Translated By Ron Argentati

17 January 2013

Edited by Gillian Palmer


Germany - Frankfurter Rundschau - Original Article (German)

The Newtown massacre is stoking the discussion over America's culture of violence. Now video games like “Kindergarten Killer” are being scrutinized.

Wayne Lapierre has become the butt of many jokes in the United States. No television comedy show has left the director of the National Rifle Association unscathed since he suggested that the way to combat gun violence was to make guns more available in society. He blamed America's culture of violence on video games and violent television programs. But he has managed to accomplish at least one thing with his rant against video games: Since Christmas, a debate has begun in America about the possible dangers inherent in violent video games like “Kindergarten Killer,” where players track down and shoot small children.

$10 Billion in Sales

The Arts section of the New York Times presented a look at the connection between playing video games like “Mortal Kombat” or “Call of Duty: Black Ops II” and their effects on the lives of the gamers who play them. Politicians on both sides came down on Wayne Lapierre's side, at least on this point, and criticized the games. The special task force headed by Joe Biden also put video games on its agenda for examination.

Biden's focus is basically on finding ways to better control the acquisition and possession of guns. But he also promised to look at the problem from all points of view, and not to exclude any possible contributing factors. So on Friday, he sat down with representatives of the video gaming industry to discuss what could be done.

Biden really took the industry to task, despite the fact that it has over $10 billion per year in sales in the U.S. alone, but stopped short of making any judgments. The vice president admitted to gaming industry officials that there was no proven connection between their games and real life incidents of violence.

Biden was also in agreement with industry representatives that their current self-policing efforts — including age limits for certain games and warning labels concerning content — were sufficient. The only thing Biden suggested was that the industry improve communications publicizing what they were already doing.

Biden was prevented from proposing more drastic measures by the game industry's deep financial pockets, but especially by the Supreme Court's decision last year that video games enjoyed First Amendment protection under the Constitution. Any government attempt to regulate or limit the industry would have to reckon with tough legal trench warfare.

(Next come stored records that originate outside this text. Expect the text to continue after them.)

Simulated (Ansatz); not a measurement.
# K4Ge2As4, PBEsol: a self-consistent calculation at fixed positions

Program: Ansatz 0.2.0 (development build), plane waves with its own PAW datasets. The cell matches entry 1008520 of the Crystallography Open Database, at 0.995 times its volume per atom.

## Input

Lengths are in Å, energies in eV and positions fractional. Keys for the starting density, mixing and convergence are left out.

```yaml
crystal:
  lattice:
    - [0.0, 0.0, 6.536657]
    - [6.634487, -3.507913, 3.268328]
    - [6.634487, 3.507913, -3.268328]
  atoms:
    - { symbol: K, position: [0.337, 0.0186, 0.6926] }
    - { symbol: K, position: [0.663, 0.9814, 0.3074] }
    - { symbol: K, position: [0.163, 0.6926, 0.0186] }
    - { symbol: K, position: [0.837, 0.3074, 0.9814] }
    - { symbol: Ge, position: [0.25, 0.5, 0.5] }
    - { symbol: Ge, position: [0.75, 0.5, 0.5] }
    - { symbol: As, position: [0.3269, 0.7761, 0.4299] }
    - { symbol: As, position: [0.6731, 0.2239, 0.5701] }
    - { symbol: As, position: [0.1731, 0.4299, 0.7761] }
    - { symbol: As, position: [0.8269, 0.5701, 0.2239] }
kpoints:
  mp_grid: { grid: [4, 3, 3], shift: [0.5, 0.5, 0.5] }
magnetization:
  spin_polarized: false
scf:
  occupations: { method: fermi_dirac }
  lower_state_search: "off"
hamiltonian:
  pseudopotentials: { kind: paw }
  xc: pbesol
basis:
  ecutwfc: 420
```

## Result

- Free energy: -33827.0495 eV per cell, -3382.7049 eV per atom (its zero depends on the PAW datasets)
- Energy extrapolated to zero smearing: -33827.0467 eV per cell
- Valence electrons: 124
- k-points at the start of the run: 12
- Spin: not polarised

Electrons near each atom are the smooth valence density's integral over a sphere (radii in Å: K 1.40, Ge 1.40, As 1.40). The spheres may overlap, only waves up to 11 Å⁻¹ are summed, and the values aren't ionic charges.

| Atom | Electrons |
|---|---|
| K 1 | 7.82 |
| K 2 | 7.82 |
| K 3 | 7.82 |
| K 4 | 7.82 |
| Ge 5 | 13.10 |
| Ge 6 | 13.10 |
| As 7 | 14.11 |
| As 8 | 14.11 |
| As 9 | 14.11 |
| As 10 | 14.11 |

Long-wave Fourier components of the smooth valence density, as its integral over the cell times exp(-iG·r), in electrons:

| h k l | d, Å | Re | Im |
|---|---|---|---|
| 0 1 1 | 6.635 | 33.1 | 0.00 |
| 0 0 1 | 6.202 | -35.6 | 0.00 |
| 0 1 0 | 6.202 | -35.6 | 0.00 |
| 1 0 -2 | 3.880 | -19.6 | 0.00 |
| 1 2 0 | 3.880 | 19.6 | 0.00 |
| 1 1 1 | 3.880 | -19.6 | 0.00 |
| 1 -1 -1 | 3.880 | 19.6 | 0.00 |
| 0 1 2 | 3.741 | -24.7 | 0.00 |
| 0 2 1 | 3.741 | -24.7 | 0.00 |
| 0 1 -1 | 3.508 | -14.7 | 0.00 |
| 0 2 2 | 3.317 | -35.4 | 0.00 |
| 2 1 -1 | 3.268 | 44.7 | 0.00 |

Upping the Political Pressure

However, Biden has only increased the political pressure to do something about violent video games in the wake of the Newtown shootings. Gaming opponents are complaining louder than ever since Biden's half-hearted meeting with the industry. They point out that every mass shooter in the past had a history of obsessive video gaming.

But the discussion over violent video games won't displace gun control from the top spot on the agenda. Wayne Lapierre will likely have to contend with continued attacks on his organization.